By: Joshua Hodges
The race is on! Sunny skies, shouting spectators, hazardous handling, and fierce competition made for another exciting Daytona 500. The 500 was held by NASCAR yesterday at Daytona International Speedway in Daytona Beach, Florida.
Despite a clear track and sunny skies, the 200-lap event was plagued by handling issues which led to several wipeouts, by rookie racers and veteran drivers alike. The chaos began on lap 19, which saw Kevin Harvick narrowly avoid a spin out on Turn 4. On the same turn of the same lap, Sprint-Cup rookie Chase Elliot wasn’t so lucky.
Elliot, successor to soon-to-be-retired driver Jeff Gordon, is the youngest racer of all time to win the pole position at the start of the 500-mile race. Elliot’s car made contact with Carl Edwards’ and Elliot couldn’t avoid spinning out onto victory lawn. As soon as his car left the pavement, the grass seemed to explode up and out from underneath; this caused severe damage to his car and forced him to retrieve his backup car, which costed him forty laps.
Lap 57 saw Brian Vickers, filling in for an injured Tony Stewart, make bumper-to-bumper contact with Joey Logano, last year’s winner. The ensuing chaos saw Vickers come out of a two-car wipeout with no damage whatsoever, near the entrance to pit road. Edwards, who once again found himself in the middle of the chaos, wasn’t so lucky this time. Edwards clipped a wall on his front-right corner, necessitating some mid-race repair.

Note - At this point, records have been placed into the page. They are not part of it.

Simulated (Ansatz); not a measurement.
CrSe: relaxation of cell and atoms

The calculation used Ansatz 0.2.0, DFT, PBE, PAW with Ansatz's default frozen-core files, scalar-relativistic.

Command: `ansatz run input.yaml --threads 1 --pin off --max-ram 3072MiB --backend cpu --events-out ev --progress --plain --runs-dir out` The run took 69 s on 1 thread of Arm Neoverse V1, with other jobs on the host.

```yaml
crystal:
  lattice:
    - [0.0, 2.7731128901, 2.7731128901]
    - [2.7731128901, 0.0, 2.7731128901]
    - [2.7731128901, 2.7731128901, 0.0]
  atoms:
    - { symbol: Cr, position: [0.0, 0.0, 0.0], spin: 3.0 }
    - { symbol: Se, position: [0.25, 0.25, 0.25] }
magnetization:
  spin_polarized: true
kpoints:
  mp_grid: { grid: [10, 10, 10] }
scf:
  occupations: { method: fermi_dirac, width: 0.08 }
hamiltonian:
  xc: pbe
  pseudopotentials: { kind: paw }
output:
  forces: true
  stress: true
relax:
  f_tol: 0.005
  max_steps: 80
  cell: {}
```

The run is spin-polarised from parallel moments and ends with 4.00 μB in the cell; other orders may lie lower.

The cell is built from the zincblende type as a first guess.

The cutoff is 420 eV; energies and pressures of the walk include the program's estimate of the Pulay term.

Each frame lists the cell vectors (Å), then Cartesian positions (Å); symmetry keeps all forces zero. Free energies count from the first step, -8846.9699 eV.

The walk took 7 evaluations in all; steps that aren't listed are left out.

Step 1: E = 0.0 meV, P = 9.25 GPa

On lap 92, in the only wreck that didn’t occur on Turn 4, rookies: Chris Buescher and Matt Dibenedetto could not break contact from one another, and slammed headlong into the wall on Turn 1, ruining both of their days.
As if that wasn’t bad enough, Gregg Biffle had two mishaps three laps apart: he scraped a wall on lap 116, and his right rear tire shredded apart on lap 119—it turned out the tire was on the wrong side of the car and was intended for the left side.
Many fans were disappointed when Dale Earnhardt Jr. wiped out on turn 4 in lap 170—skidding across the infield, he slammed a wall head-on, popping the lid off his hood. Many fans were rooting for Earnhardt Jr., since this race marked the 15th anniversary of his father’s death in the same race. Danica Patrick fared better—when she and Biffle wiped out on Lap 184, her car followed Earnhardt’s path, but Patrick limited her damage to a broken bumper, and though her car went airborne, it neither flipped over nor hit the wall.
Patrick’s wipeout caused a caution flag during which, Denny Hamlen was allowed a free pass lap; this allowed him to overtake 30-lap leader Matt Kennseth on the last turn of the last lap and win the race by four inches, in what D.W. called “The Closes 500 Ever”.
None of the racers were injured in yesterday’s wipeouts.